Like most transitioning military veterans, my post-Navy career exploration began about four years prior to my separation date. While veterans of the modern era enjoy the benefits of a society which embraces and supports service members when compared to veterans of decades past, the transition process is still an intimidating, overwhelming, and largely unguided venture. After nearly twelve years of serving as a naval aviator in various FA-18 Super Hornet squadrons, it was time for me to decide what my next logical career progression step would be. Fortunately, I had access to co-workers, friends, and peers who were either attending or applying to various business schools, an advantage many military members don’t have.

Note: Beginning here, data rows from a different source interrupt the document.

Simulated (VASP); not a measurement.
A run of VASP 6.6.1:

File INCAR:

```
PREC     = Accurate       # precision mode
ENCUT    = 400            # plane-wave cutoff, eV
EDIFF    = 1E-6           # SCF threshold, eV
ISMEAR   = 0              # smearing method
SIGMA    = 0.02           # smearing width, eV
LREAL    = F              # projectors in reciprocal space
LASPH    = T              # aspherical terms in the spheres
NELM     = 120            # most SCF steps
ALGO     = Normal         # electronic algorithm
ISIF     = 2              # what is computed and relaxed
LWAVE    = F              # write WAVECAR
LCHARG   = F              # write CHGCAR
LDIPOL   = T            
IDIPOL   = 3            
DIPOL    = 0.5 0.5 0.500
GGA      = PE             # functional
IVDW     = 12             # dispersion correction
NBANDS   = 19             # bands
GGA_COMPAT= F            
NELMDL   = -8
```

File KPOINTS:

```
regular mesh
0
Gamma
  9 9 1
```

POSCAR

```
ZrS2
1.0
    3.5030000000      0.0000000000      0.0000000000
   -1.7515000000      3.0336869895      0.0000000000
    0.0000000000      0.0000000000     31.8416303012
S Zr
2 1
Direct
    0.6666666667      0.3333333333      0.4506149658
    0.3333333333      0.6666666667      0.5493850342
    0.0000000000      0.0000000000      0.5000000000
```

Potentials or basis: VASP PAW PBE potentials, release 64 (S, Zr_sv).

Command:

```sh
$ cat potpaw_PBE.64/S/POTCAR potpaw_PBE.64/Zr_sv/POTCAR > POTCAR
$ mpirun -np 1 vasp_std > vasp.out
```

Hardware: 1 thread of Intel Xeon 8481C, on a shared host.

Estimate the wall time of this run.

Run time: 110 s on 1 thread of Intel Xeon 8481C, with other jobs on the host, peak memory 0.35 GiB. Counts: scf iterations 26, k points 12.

Fast forward to December 2017 when I received the life-changing news that I had been accepted to MIT Sloan; I was elated, relieved, and honestly a bit apprehensive. For the first time in nearly 17 years, I was free to decide which school I would attend and where I would live. I was also three weeks out from my final deployment to the Middle East, meaning I would have to make my decision without the ability to attend either adMIT weekend.
As far as difficult life choices go, my decision to attend MIT Sloan was one of the easiest ones I’ve had to make. I reflected on my interview experience and how welcoming and genuine the ambassadors were. I was also impressed that a member of the veterans’ club went out of her way to meet me for dinner and made herself available for any questions I had despite her extremely busy schedule as an MBA/LGO. While my exposure to the school was limited, those interactions were extremely impactful and ultimately drove my commitment to Sloan.
Just over two years later, I couldn’t be happier with my decision. Sloan has exceeded every possible expectation I had of business school in terms of diversity, academic rigor, strong friendships/networks, and unrivaled career opportunities. As a veteran from a very homogeneous community, I was committed to surrounding myself with people from a wide variety of backgrounds, cultures, and life experiences and that has absolutely been the case at Sloan. The size of our school was also very important to me. As members of a class of just over 400 students, we have the opportunity to develop relationships that go well beyond the surface level of the classroom. My classmates are humble, helpful (almost to a fault), kind, brilliant, and driven.
One of my favorite aspects of Sloan is the Ask Me Anything (AMA) panel. Each fall leading up to Veterans’ Day, the veterans’ club leads a panel on our experiences as military members prior to Sloan. This panel gives students the opportunity to learn more about their veteran and active duty classmates in an environment that fosters deep yet respectful conversations. More impressively, these panels often lead to follow-on discussions, helping us all understand each other more thoroughly.
All in all, my experience has been a 10/10. As a Sloanie, I never feel like I am typecast as simply a vet. We are all valued for the various experiences we bring to the table, regardless of our age, gender, or prior careers. I feel confident that the tools I have been armed with have prepared me for my future after Sloan, not only for the immediate next steps, but throughout my entire career.